Our reading this week comes from Mark 6:14 through the end of chapter 7. I want to focus on one passage specifically from chapter 7.
Mark gives us a little background on how the Pharisees had created traditions and laws that God did not, and gives us an example of how they tried to bind these traditions on others (similar to what we talked about in our sermon Sunday.) The particular tradition in question here had to do with ceremonial hand washing. We know from history that Pharisees often monitored the washing jars (these are the same that Jesus used to change water to wine in John 4), and would threaten and punish anyone who didn’t observe this tradition.
Notice the question that they ask in verse 5:
“Why don’t your disciples live according to the tradition of the elders instead of eating their food with defiled hands?” Mark 7:5
Notice this has nothing to do with honoring God, but the tradition of the elders. Jesus condemns their actions, and addresses the problem with their hearts by quoting Isaiah. He summarizes this by saying
“You have let go of the commands of God and are holding on to human traditions.” Mark 7:8
Do we ever put our traditions over God’s commands? There is nothing wrong with a tradition until we start holding that tradition just as sacred as the words of God. I have seen some Christians come unhinged at the very idea of altering anything we do. You wouldn’t believe the outrage I received years ago when suggesting we move the Lord’s Supper to a different time in the service! And when the silver colored communion trays were replaced with gold colored ones? Yes…we’re often guilty of this as well.
The Pharisees were refusing to help their own families, specifically their fathers and mothers, by dedicating something their families need to God. Follow this scenario with me. You wake up tomorrow and find someone starving to death in your yard. He begs you for some food, but you decide you can’t buy him a breakfast because you might give that money to God someday. This is basically what the Pharisees were doing, and teaching others to do…even when those in need were their own parents.

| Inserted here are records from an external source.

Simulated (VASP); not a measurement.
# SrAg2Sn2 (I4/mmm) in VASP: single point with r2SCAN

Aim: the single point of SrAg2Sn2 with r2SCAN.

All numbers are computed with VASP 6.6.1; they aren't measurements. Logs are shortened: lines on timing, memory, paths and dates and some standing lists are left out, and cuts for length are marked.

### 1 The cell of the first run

But Jesus works to address their misinterpretation of the Scriptures. He tells them that people aren’t defiled by what they eat, which is a huge departure from Jewish practice. This is such a departure from the norm that Mark includes a parenthetical clarification:
“(In saying this, Jesus declared all foods clean.)” – Mark 7:19
Instead, Jesus clarifies that what comes out of someone makes them unclean…their actions, their words, their thoughts. To summarize the teaching of Jesus here: Don’t focus on the external, but the internal. Get your heart right, then the external will correct itself.
Seek God, and work to get your heart inline with what God truly calls us to.